One of the most debilitating side effects of liberal intellectual fashion in modern times is a peculiar species of political colorblindness: nothing pink or red registers accurately. No matter how tyrannous a regime or doctrine may be, as long as its left-wing credentials are in good order it enjoys a powerful rhetorical dispensation, a sort of metaphysical nihil obstat. The generic name of this dispensation is “idealism”: in theory a patent of noble intentions, but in practice a seductive moral narcotic that coats everything it touches with a glaze of mendacious sentiment. Even the most barbarous left-wing despotism can be camouflaged by repeated doses of this specific.
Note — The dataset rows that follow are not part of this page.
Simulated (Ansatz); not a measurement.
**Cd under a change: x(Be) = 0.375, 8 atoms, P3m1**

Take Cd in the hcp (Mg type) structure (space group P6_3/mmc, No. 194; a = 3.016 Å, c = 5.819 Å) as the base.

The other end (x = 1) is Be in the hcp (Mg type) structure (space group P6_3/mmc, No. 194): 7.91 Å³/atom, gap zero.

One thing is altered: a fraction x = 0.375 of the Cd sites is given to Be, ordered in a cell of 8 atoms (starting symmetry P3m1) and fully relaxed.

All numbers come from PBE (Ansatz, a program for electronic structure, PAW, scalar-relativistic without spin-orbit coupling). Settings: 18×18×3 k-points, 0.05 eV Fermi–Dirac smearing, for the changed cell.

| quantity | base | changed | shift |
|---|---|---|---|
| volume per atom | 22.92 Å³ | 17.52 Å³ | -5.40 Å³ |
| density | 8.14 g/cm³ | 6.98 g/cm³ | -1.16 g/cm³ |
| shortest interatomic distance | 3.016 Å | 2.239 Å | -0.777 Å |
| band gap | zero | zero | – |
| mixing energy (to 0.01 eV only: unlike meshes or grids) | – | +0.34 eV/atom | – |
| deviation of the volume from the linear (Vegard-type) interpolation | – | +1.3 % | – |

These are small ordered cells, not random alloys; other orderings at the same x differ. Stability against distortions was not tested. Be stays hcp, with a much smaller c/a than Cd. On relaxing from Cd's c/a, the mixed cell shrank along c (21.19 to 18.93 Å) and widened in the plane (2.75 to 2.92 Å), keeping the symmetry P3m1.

Not that despotism itself always goes unrecognized: indeed, part of the romance is to acknowledge and even deplore the “excesses” and cruelties of particular actors while praising the underlying “ideals” that supposedly inform the “movement.” The early-modern master of this spiritual legerdemain was Jean-Jacques Rousseau, who prattled on about establishing the “reign of virtue” while laying the groundwork for extraordinary tyranny. “Those who dare to undertake the institution of a people,” Rousseau wrote in a chilling passage of The Social Contract, “must feel themselves capable, as it were, of changing human nature, of transforming each individual … into a part of a much greater whole, … of altering the constitution of man for the purpose of strengthening it.” Not for nothing did Rousseau’s disciple Robespierre speak of “virtue and its emanation, terror.”

Not for nothing did Rousseau’s disciple Robespierre speak of “virtue and its emanation, terror.”

In our own day, such Rousseavian subterfuge has cropped up as regularly as weeds wherever Marxism and its offshoots (Communism, socialism in all its varieties) have flourished. In “A Dearth of Feeling,” her contribution to our series on the Future of the European Past that appears in this issue, the political correspondent Anne Applebaum provides an insightful analysis of this phenomenon. In the course of her essay, she has occasion to quote Tina Rosenberg—the latest addition to The New York Times’s stable of editorial writers and author of the Pultizer Prize-winning book about Eastern Europe, The Haunted Land. Quoth Ms. Rosenberg: “Communism’s ideals of equality, solidarity, social justice, an end to misery, and power to the oppressed are indeed beautiful.” Anne Applebaum comments: “Here it is again: the ideas were fine, it is the people who failed. That the ideas were wrong, still escapes her; that Hitler had ideals, too, is also not mentioned.”

How can we account for this political color blindness? Why is it that everything red comes out looking peachy? As Ms. Applebaum points out in her essay, it is well known that Stalin killed at least twice as many people as Hitler. Why then are not Stalin’s “ideals”—the “beautiful” ideals of Communism—as thoroughly discredited as the “ideals” of Nazism? Part of the reason, Ms. Applebaum suggests, lies in “a deep desire to protect the legacy of the Western Left,” whose intellectual sources and guiding rhetoric are consonant with those of Soviet Communism: “To condemn the Soviet Union too thoroughly would be to condemn a part of what the Western Left held dear.”

Among much else, Ms. Applebaum’s important essay makes it clear that until we are prepared to strip Communism of its façade of virtue and regard it, along with National Socialism, as one of “the great ills of our century,” we will be condemned to misunderstand not only the history of Communist regimes but also our own recent history, especially as regards our role in the Cold War. Coming to terms with the truth means not simply rejecting Stalinism, but understanding that what Tina Rosenberg—like so many other Western intellectuals—regards as the “beautiful” ideals of Communism are themselves irredeemably corrupt. It means understanding that the rhetoric of idealism is often a cloak for tyranny. It means, finally, dispensing with the the rose-colored spectacles that endow every impulse toward socialism with the patina of virtue.